Generative networks can embroider sentences into stories and melodies into full-fledged arrangements. A new model does something similar with drawings.
What’s new: Researchers at the University of Oxford, Adobe Research, and UC Berkeley introduce a model that interactively fills in virtual pencil sketches. SkinnyResNet turns crude lines drawn in a web browser into photorealistic pictures complete with colors and textures.
Key insight: Most sketch-to-image networks require users to create a complete sketch before transforming it into a finished picture. To bridge the gap between initial strokes and completed outlines, the model starts conjuring detailed images from the first pencil mark.
How it works: The system is based on two generative adversarial networks. A sketch-completion GAN predicts what the user aims to draw, and an image-generation GAN acts on the prediction to generate an image.
- The authors constructed an outline-to-image dataset comprising 200 pairs in 10 classes. They obtained the images by searching Google and extracted the outlines digitally.
- The sketch-completion GAN generates a complete outline from the current state of a user’s sketch. It was trained on partial outlines created by deleting random patches from full outlines.
- The user chooses a class of object to sketch. The image-generation GAN takes the predicted sketch and object class, and generates a photorealistic image.
- Another neural network controls the image-generation GAN to create the type of object selected. The GAN is composed of CNN layers, and the control network can toggle particular channels on or off depending on the object class. In this way, different channels specialize in generating different image classes.
Results: Arnab Ghosh and colleagues compared their model’s output with that of an encoder-decoder network inspired by MUNIT. They fine-tuned a pretrained Inception v3 network on their dataset and used it to classify images generated by both models. The classifier correctly identified 97 percent of SkinnyResNet images compared with 92.7 percent of the encoder-decoder’s output. A group of human labelers classified 23 percent of SkinnyResNet’s output as real images, while labeling only 14.1 percent of the encoder-decoder’s output as real.

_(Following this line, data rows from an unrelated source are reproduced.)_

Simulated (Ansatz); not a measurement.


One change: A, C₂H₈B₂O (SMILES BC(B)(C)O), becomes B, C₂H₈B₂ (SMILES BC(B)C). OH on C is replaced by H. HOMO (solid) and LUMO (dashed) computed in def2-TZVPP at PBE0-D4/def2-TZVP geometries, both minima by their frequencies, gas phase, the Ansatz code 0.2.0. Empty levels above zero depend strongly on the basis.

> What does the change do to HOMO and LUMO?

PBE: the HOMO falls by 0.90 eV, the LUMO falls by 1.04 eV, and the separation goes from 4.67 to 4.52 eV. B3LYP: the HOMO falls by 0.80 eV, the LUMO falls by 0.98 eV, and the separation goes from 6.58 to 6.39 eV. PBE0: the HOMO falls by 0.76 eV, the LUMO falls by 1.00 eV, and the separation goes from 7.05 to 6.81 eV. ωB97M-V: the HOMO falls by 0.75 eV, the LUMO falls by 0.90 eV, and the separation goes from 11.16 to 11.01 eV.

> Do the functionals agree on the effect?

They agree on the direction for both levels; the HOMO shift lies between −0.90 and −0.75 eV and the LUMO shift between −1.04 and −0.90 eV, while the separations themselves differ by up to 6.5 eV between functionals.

Why it matters: We’ve come a long way since Photoshop 1.0, and this research may offer a glimpse of the design tools to come. Rather than passive programs modeled after real-world items like pencils and paintbrushes, such tools might evolve into proactive assistants that help designers visualize and finish their creations.
We’re thinking: Why stop at drawing? Tools for writing and music composition are already headed in this direction. Other creative pursuits like 3D modeling, mechanical design, architecture, and choreography could take advantage of similar generative techniques.